Authors developed an algorithm for the image
processing, which uses one camera installed on the
vehicle. The stability of the algorithm has been
tested in different conditions, such as lightning,
shadows from adjoining building, vehicles etc. The
algorithm is implemented in two stages. At the first
stage, the algorithm finds the point of descent on the
road, and then carefully selects the segments. The
lines of the roadway were made by using
information about the point of the road boundary. A
heuristic filter was used to check and detect the road
lanes. The Kalman's filter is used in order to track
the road lane and processing the critical sections
where the detection algorithm does not work.
The paper (Janda F., et al., 2013) is presenting a
reliable real-time approach for determining the
edges of roads by obtaining information from the
radar and video camera. The road edge is defined as
the transition from asphalt to off-road. The
integration of the multi-lane detection system is
shown, that makes this approach independent of the
number of lanes and the visibility of the lane marks.
System's performance is evaluated by using the
reference data. Information about road geometry,
curvature and the relative position of the vehicle is
critical for advanced driver-assistance systems
(ADAS). The detection of the road edge is the main
component for proposed functions, such as
preventing the crossing road edge, which keeps the
vehicle on the under control area. This work is the
part of the European project «interactiveIVe» that
explores the new technologies and approaches to
improving vehicle's safety via an integrated
platform.
Paper (Pydipogu P., et al., 2013) describes the
application of the IPM (Inverse Perspective
Mapping) method. The system receives a video
image by the camera installed on the vehicle, and
then uses several processes to detect objects and
road markings. A universal methodology was used
to detect lanes and objects. A simple heuristic
method was developed and it gives reliable results of
detecting and tracking objects and lanes on a video
stream. The heuristic method also gives effective
results in the detection and tracking of several
vehicles, regardless of distance.
An obstacle detection method based on moving
cameras was developed in (Shah V., et al., 2016).

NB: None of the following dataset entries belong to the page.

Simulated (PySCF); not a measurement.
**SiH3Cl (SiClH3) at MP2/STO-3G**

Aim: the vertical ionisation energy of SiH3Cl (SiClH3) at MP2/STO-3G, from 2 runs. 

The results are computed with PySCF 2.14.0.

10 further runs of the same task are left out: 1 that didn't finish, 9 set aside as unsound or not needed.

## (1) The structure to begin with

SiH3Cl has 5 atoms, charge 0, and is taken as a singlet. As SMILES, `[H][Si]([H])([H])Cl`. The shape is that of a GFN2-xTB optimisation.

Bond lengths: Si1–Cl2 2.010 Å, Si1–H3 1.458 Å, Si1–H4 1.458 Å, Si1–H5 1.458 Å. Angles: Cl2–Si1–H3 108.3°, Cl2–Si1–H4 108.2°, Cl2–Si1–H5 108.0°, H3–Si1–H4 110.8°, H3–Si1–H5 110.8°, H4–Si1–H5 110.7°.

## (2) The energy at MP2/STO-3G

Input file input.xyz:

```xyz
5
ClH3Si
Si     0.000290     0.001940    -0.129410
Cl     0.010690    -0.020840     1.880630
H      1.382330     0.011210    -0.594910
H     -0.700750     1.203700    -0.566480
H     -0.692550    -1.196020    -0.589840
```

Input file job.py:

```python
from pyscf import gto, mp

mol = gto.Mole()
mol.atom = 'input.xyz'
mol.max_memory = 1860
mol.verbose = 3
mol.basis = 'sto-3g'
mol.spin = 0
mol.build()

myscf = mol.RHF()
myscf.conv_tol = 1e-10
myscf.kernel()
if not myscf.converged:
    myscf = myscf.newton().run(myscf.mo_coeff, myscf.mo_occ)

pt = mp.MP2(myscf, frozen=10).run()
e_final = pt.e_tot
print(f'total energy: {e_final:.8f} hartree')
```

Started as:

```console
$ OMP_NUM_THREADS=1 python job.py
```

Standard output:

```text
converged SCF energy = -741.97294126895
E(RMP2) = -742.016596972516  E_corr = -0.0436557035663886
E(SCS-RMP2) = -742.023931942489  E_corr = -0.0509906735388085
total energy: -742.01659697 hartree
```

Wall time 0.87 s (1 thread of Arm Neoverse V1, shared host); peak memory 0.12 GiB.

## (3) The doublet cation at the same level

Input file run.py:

This method was used to detect various obstacles
(animals, traffic signs, obstacles, roadway
irregularities), knowing the size of the roads. A new
technique for detecting obstacles through moving
cameras was proposed, that has several limitations in
comparison with stationary cameras. The latest
research trends were analyzed in this paper.
In the paper (Sumi K., and Arun Kumar M.,
2017.) various methods of detection and recognition
of traffic signs are explained. To detect the traffic
signs and recognize their text, different methods are
applied in order to get the desired accuracy. A
comparative research of the methods is carried out
and their effectiveness is explained. The authors of
the paper suggest dividing the problem of detecting
traffic signs into two stages. The first step is to find
out the area of the desired traffic sign. The second
stage is character recognition.
The system in (Fifik M., et al., 2010) is based on
a two-stage traffic signs detection scheme. Input is
the image that contains the information for
extraction. A block called "Hypothesis Generation"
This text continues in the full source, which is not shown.